When critically-acclaimed artist Niki de Saint Phalle died in May 2002, we were shocked by the lack of retrospective analysis and dialogue around the pioneering body of work she left behind. It was only after several years had passed that retrospective shows began to emerge.

Fortunately, in the last six years, some of the best art schools in the world have been producing lots of talented women curators.  This means that, at last, the art world is beginning to change.  The narrative, analyses and contexts of female artists, their perspectives and stories are finally de-mystified and freed from the “is she physically attractive enough (if she’s not socially connected) for us to promote her work?” tradition.

In fashion, it has taken the first female designer at Christian Dior, Maria Grazia Chiuri (appointed Creative Director in July 2016), to address these questions on the international stage last week asking openly the provocative question on her slogan t-shirt, “Why Have There Been No Great Women Artists?” (citing Linda Nochlin, 1971) and dedicating her collection (SS18, pictured here) to the inspiration and narrative of Niki de Saint Phalle’s art.

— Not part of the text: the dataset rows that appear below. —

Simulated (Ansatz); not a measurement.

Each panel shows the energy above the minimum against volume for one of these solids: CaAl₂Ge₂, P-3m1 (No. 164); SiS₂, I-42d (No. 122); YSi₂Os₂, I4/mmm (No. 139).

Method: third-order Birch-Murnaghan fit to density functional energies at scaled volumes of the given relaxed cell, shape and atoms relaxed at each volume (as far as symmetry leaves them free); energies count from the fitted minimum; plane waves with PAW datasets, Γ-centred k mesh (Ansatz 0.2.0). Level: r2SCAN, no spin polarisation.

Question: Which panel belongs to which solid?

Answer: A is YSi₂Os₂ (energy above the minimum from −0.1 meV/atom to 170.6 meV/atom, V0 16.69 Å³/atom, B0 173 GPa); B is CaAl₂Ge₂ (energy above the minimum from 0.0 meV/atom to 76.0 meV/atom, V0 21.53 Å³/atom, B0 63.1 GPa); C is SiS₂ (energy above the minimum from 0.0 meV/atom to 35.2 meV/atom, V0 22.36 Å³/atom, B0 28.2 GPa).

Just as most artists suffer emotional abuse or neglect in their early years, (for instance, Louise Bourgeois and Yayoi Kusama), so too did Saint Phalle. In her many illustrated poems, she wrote, “As in all fairy tales, before finding the treasure, on my way I met dragons, witches, magicians and the angel of temperance.”

For anyone familiar with Dante or RD Laing, they know that ‘dragons’ are not just attractive watercolours in a bedtime storybook but experienced as very real agencies in adult mental health. Of course, the western cultural tradition has been to put women who experience hallucinations and hear voices into workhouses or set them alight.

Maria Grazia Chiuri evidently identifies with these questions of female cultural anonymity and deprecation through the work of Linda Nochlin and Niki de Saint Phalle. The beauty of Chiuri’s creative expression here is that her thoughts are made performance in the theatre of fashion. This is a sign of progress as it allows the anonymity and silence at the heart of this collection to be seen, discussed and worn.

In the photo shown above, the porosity of the skirt shows us the vulnerability of boundaries expressed in Chiuri’s fabric. The green dinosaur represents the demonic symbol that can ambush the artist’s mind at any point and the fishnet top echoes a similar porosity and susceptibility to disruptive influences. The shattered mirrors covering the cavernous walls, floor and ceiling of the catwalk environment symbolize the perceived fragmentation of Niki de Saint Phalle’s Self. The effects of the artist’s suffering and the open manifestation of its symbols in this fashion house’s collection can be seen clearly and this, we believe, is a step in the right direction. It has taken a woman designer to bring this dialogue into high fashion where other designers may have kept the underlying complexes oblique. For an analysis on ‘autistic sites’ and destructive chaos in the fashion industry, see our essay in Sandy Black’s most recent book.

For further dialogue, why not link up with us and the Royal College of Art and London College of Fashion at the Freud Museum this week for their Fashion & Psychoanalysis conference taking place on  14th – 15th October 2017?

Here’s Vogue’s analysis of the Dior SS18 show.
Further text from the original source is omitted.